You can choose to view Preview and Toolpaths together, Preview alone, or Toolpaths alone. You can also select front view, top view or 3D view.
Notice how under Messages there's a warning: “Marked areas need a smaller tool.” Anything covered in red won't be milled. The red warnings indicate that the end mill selected is too large to to fit into the shape you’re trying to cut. Sometimes red warnings mean you need to go back to your design and change something so that all your features can be correctly milled.

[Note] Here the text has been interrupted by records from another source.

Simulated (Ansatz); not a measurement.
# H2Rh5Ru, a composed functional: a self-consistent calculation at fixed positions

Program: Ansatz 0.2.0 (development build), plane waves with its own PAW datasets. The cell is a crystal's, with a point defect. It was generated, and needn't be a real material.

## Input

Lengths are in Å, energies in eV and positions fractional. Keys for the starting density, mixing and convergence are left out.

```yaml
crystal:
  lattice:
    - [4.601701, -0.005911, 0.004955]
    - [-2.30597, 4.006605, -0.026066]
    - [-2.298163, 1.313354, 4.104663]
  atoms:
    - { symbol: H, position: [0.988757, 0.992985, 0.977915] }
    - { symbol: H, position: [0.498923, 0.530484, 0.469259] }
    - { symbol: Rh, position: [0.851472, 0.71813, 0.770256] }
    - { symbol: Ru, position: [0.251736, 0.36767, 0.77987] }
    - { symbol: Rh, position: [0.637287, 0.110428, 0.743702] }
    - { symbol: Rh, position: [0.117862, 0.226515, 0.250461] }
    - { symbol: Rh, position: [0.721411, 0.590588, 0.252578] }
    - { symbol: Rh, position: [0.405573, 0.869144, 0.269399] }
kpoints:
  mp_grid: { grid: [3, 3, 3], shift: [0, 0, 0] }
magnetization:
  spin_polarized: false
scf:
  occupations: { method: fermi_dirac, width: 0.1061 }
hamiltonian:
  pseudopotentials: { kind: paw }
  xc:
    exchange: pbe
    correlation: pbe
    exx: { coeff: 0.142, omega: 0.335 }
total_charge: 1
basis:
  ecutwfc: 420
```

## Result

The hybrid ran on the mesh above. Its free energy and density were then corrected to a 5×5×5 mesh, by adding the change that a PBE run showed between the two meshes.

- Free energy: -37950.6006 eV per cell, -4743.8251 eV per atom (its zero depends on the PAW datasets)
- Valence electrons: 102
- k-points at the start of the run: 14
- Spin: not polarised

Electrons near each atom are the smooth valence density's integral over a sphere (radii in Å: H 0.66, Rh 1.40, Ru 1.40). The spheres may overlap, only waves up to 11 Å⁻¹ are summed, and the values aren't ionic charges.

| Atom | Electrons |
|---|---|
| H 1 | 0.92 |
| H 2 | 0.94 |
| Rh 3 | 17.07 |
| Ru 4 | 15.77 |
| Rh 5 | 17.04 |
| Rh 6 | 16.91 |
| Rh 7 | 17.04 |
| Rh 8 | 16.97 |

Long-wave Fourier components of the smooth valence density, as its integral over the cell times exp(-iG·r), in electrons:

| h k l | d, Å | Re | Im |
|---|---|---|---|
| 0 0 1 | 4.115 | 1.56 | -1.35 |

For instance, if there's a red warning between two traces, then the machine won’t be able to fit your selected cutting tool between the two traces. If the milling process is not able to separate one trace from the other, your board won't work as designed. For this project, if you zoom in, you can see a small red mark in the letter “S”. The red mark is telling us that one corner will be slightly rounded because the end mill can’t completely fit into the corner. In this case, the corner won't affect the functionality of this board, so we can ignore the warning.
The image below summarizes all the steps we’ve finished so far and shows what your completed setup should look like. Check each setting and make sure your software screen matches this image. The only things that might be different are the Material Size and Material Placement sections because you’ve entered specific values for the PCB board you measured with digital calipers.
Step 5: Mill your design.
At this point, we’ve loaded the 1/32” flat end mill, entered PCB board thickness and tape thickness measurement values, clicked the Loading button to bring the bed towards the front of the milling machine, attached the PCB board to the spoilboard, opened the .brd file, moved the design slightly away from the edges of the PCB board, selected the 1/32 flat end mill, and double checked that our setup looks like the diagram up above.
When you’re happy with how everything looks, place all four windows onto the milling machine. Now you’re ready to click “Start Milling” and watch the Bantam Tools Desktop PCB Milling Machine mill your board!
It’s a good idea to stay close by your machine while it’s milling. Never leave a working machine unattended. This board will take about 4 minutes to cut.
Step 6: Remove the board from the machine.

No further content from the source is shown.